Homeland (Channel 4)
Rachel Cooke is impressed by a new series with messed up morals.
The new Showtime series Homeland (Sundays, 9.30pm), for which some of us have been waiting for ages, is really rather good - by which I mean that after only one episode, I'm hooked and desperate to see part two. Is Sergeant Nicholas Brody (Damian Lewis), recently returned from eight years as a prisoner in Iraq, an all-American hero or an al-Qaeda operative? Is Carrie Mathison (Claire Danes), CIA agent extraordinaire, a delusional lunatic or the only person with the wits to have noticed that Brodie has been "turned"?

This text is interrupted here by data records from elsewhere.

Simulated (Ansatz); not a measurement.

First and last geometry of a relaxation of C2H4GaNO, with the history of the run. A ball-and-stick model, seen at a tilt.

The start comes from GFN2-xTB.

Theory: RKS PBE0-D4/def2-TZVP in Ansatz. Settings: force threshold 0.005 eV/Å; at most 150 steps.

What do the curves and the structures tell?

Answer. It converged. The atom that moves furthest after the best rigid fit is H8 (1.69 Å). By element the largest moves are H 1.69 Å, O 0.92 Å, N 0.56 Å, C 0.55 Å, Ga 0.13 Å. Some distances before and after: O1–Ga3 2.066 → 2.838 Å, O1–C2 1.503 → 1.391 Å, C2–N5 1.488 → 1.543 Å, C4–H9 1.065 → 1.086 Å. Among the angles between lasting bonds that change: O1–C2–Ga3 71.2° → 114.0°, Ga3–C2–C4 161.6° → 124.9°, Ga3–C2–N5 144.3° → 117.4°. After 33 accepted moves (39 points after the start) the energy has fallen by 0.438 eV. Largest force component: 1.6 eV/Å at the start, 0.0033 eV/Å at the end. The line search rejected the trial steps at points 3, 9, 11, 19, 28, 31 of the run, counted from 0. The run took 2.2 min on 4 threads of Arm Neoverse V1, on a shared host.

You have to admit that the set-up is a good one, guessing games being the best way to keep an audience wanting more. OK, so there are - when you think about it - some improbabilities, but this being slick, expensively made American TV, you tend not to notice them until afterwards. If the series was set in Britain, with Mathison living in a flat in Kennington and Brodie and his family stationed in, say, Plymouth, I fear I'd be somewhat less goggle-eyed.
It has its share of clichés, too. In the first episode, Brodie's wife, Jessica, was in bed, writhing ecstatically with her new lover when - dring, dring! - the telephone rang. Why do missing-in-action servicemen always ring at the very moment their wives are enjoying orgasmic sex with their husbands' close friends?
On the other hand, I enjoyed the fact that both Brodie's army superiors and the director of the CIA's counterterrorism centre, David Estes (David Harewood), were more concerned with trundling him in front of the TV cameras than with his health (as his plane from Germany was about to land, he was in the loo throwing up his guts). Believable. Neat, too, that the president was not there to greet his poster boy for the war, only the Veep. Most series would have been unable to resist bringing on the main man. Cue hands on hearts and "The Star-Spangled Banner".
The best thing about it are the two central performances. Damian Lewis is great. I still shiver at the memory of his Soames in ITV's 2002 version of The Forsyte Saga. Lewis has a confidence - possibly born of that posh school he attended - that liberates him wonderfully from the curse of acting-with-a-capital-A, and there is something rodenty about his features that enables him to look sympathetic one moment and utterly weasel-like the next. Danes, meanwhile, has put her character just the right side of irritating (though, with 11 episodes to go, she could easily tip over to the other side). Mathison has a mood disorder and takes anti-psychotic drugs, though her bosses do not know it. Danes plays her just a little twitchy, just a little bug-eyed.
The writers are cleverly messing with morals when it comes to her character. She wants to defend the US from a terrorist attack but her methods are guaranteed to induce queasiness. Where is her empathy? Having installed cameras and bugs in Brodie's house - she did not have her superiors' permission to do this - she sat coolly watching as he entered both his house for the first time in eight years and, a little later, his wife. She is pretty dislikeable: a highly unusual thing for a female lead to be in an American drama. Some will inevitably liken her to the equally dogged Sarah Lund in the Danish series, The Killing.
But where Lund is still and silent, Mathison is jittery and occasionally frantic. I would not want her on my side and it will be interesting to see how this emotional distance plays out several episodes down the line. Will I be rooting for her? Or will I long to see her in an orange prison overall?
As for Brodie, let's hope that his character's plight will come to haunt Homeland addicts. The after-effects of torture aren't pretty. But if he has "turned", will this be presented as a simple, out-and-out act of treason? Or will it be more nuanced than that?
Going over to the "other side" might begin as a survival mechanism. It might also be the result of a particularly clever and heinous kind of torture. If the writers are brave, they will go the grey rather than the black-and-white route (see the very ugly 24, with whom Homeland shares its producers). Fingers crossed they don't wimp out.